The first of the book's four chapters considers the role of biblicism in efforts to either justify rebellion or demand obedience to the monarch in the early 1640s, immediately before the outbreak of war, with particular emphasis on the fast sermons preached before parliament from 1640 to 1642. Pečar argues that since ‘parliamentary speeches were not usually printed … these sermons were the most easily accessible and regularly available source of political commentary at the time – and they were delivered almost exclusively in the political language of biblicism’ (p. 31). Rejecting interpretations which understand these sermons as primarily spiritual appeals, Pečar demonstrates their political significance, stemming chiefly from the assertion that ‘Obedience to God was not something to be carefully and deliberately balanced against other loyalties’, such as loyalty to a monarch, but rather a special duty surpassing all others; this ‘inevitably led to the conclusion that’, if the king refused to act in a godly way, then ‘religious reform and English salvation would need to be brought about against the will of the king, if necessary’ (p. 46).

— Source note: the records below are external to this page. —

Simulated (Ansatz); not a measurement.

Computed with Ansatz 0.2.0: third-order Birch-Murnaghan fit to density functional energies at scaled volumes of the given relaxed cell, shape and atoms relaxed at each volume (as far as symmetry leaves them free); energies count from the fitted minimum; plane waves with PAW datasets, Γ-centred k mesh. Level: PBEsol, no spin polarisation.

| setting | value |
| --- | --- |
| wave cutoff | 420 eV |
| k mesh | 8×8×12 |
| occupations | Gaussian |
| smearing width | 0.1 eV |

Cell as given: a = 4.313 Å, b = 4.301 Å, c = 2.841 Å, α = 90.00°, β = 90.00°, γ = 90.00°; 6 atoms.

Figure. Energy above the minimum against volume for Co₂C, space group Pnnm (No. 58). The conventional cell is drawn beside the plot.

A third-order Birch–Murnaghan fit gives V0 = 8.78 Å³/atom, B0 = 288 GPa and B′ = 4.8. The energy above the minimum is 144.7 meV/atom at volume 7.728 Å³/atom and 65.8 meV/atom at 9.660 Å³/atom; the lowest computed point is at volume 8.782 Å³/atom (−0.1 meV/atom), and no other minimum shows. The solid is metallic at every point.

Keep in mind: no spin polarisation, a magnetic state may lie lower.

The second chapter, somewhat awkwardly, hurtles backwards in time to the scriptural exegesis of James vi & i during the period of his rule in Scotland from 1567 to 1603. Pečar stresses the unusual rate of James's publications during this period, arguing that ‘James turned royal authorship into a personal trademark, treating it as the most important component of his public image’ (p. 71), and that, in his theological works in particular, James framed himself ‘as a theologian and a prophet’, not only for religious reasons, but for political ones as well (p. 71). In these chiefly exegetical texts, James sought to undermine Scottish Presbyterians, while simultaneously shoring up his position as a staunch opponent of the pope, with the ultimate aim of appeasing Elizabeth i, and a firm eye on the ultimate possibility of accession to the English throne.

The third chapter shifts to debates concerning the divine right of kings, again especially foregrounding the thought of James vi & i. In Pečar's reading, James's The true lawe of free monarchies (1598) ‘did not merely reiterate well-trodden arguments’ but used scriptural precedent to develop the notion of the divine right of kings in a new way (p. 115). While previous advocates had pointed to the examples of Adam, Noah and Nimrod as the establishers of biblical monarchy, arguing that divinely authorised patriarchal rule of the family provides a natural model for the political community as well, James ‘traced the origins of kingship not to the creation, but to the Israelites’ plea to Samuel to install a king over them and grant him full and irrevocable sovereignty’ (p. 115). This was a permanent surrender of their sovereign rights by the people, and Samuel's warning prophesied a new law of God endowing Christian monarchs with unrestricted authority. Royal authority was thus established not on debated legal principles, or questions of natural law or philosophy, but on a specific intervention of God in salvation history to establish a monarchy. The use of biblicism enabled advocates of the divine right to sacralise the monarchy, and ‘elevate it above the swamp of political conflict and undermine the arguments deployed by critical voices who sought to present the monarchy as a product of the will of the people and thereby assign the latter a role in limiting the powers of the Crown’ (p. 122). Pečar further traces these efforts through the production and promotion of the King James Bible, various elements of which are framed as part of political efforts to associate divine and royal rule. The 1616 production of a collected edition of royal works, designed to visually resemble the King James Bible, is emphasised as a central ‘part of a deliberate strategy to present James’ works as equivalent in status to Scripture and the king himself as a successor to the authors of the bible’ (p. 140).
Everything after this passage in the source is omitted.